Jamaica is ready to send soldiers, police to re-establish order in Haiti
SAN JUAN, Puerto Rico — Jamaica’s prime minister said his government is willing to send soldiers and police officers to Haiti as part of a proposed multinational security assistance deployment.
The announcement comes a week after U.N. special envoy for Haiti Helen La Lime said she hoped that the U.N. Security Council would deal “positively” with the pending request from Haiti’s government for international armed forces despite the U.S. and Canada showing no interest.

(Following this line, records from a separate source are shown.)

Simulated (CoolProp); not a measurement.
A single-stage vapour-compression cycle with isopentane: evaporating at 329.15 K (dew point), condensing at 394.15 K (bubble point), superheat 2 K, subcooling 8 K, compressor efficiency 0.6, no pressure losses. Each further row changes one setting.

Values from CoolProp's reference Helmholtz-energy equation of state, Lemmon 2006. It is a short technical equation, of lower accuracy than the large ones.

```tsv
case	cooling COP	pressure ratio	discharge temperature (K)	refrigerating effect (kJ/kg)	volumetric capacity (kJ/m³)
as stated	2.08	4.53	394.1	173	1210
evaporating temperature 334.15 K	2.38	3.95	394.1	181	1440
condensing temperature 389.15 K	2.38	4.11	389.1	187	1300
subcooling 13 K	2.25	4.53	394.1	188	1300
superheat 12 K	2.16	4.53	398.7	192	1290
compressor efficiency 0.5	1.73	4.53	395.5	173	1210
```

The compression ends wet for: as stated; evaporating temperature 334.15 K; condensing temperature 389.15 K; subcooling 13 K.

Jamaican Prime Minister Andrew Holness told the island’s House of
Representatives on Tuesday that he wants to help Haiti and “support a return to a reasonable level of stability and peace, which would be necessary for any inclusive, democratic process to take root.”
The announcement appears to mark the first time that a nation in the Western Hemisphere publicly offers boots on the ground after Haiti’s prime minister and other top officials requested the immediate deployment of foreign troops in early October amid a crippling fuel siege blamed on the country’s most powerful gang.
U.N. Secretary-General António Guterres and La Lime have backed Haiti’s plea to no avail.
The U.N. Security
Council has mulled the request but taken no action, opting instead to issue sanctions on people including Jimmy Chérizier, a dominant gang leader and former police officer blamed for masterminding multiple massacres.
“It is our impression that the international community has not yet taken stock of the urgency of the situation that the Haitian people are facing,” Léon Charles, former chief of Haiti’s National Police, said Wednesday during an Organization of American States meeting.
“My country is experiencing one of the most difficult moments in its history,” said Charles, who is Haiti’s permanent representative to the OAS.